Plus they could start up using it again anytime.
Not necessarily. Three years of non-use is presumptive abandonment, and places the burden on them to show that the non-use was excusable for one of the various reasons. If there has been abandonment in fact, then simply starting again in the future does not tack onto their original period use. You can't simply not use a mark for, say, nine years out of a ten year renewal interval, re-start use "anytime" and claim to have had continuous rights in the mark.
Here, there is an additional significant fact. It would be difficult for them to argue that they maintained an intention to continue use, because the domain name in question was abandoned by them. UDRP's in which the complainant is the party that let the name go are something of a special class, which have gone either way depending on some additional facts not stated here.
One thing that would be interesting to know is how close is this registration to the next maintenance payment deadline. The OP is probably unaware of the 6 and 10 year renewal dates.

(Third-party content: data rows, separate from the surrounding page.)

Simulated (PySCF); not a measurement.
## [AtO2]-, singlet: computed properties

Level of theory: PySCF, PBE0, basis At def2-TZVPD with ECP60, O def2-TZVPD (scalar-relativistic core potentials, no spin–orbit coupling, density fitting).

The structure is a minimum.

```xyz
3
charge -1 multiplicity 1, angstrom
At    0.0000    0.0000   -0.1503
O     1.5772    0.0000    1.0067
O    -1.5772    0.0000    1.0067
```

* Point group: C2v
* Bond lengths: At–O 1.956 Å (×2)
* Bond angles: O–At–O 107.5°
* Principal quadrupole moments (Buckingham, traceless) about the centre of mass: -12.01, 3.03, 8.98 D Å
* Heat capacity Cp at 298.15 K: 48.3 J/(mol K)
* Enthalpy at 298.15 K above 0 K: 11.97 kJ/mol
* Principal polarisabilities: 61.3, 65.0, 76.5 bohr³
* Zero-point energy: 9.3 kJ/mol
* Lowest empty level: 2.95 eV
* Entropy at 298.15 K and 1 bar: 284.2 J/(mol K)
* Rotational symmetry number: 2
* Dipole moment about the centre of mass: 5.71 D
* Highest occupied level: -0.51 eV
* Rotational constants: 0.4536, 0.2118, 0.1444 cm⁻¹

If the renewal period expires, say, next week or something like that, then it's just a matter of days before that registration ceases to exist. Simply because a mark is registered today, does not mean that it will be registered into the future indefinitely. So one important thing someone would need to know in order to render a competent opinion, among other things, would be when was the registration issued, and when was the last renewal payment made?
If the indications are that (a) they have not been using the mark, (b) they let their domain name go, and (c) the registration is close to abandonment for non-renewal, then it may simply be a short wait before the registration is likewise gone. But there simply aren't enough facts stated in the OP to know that.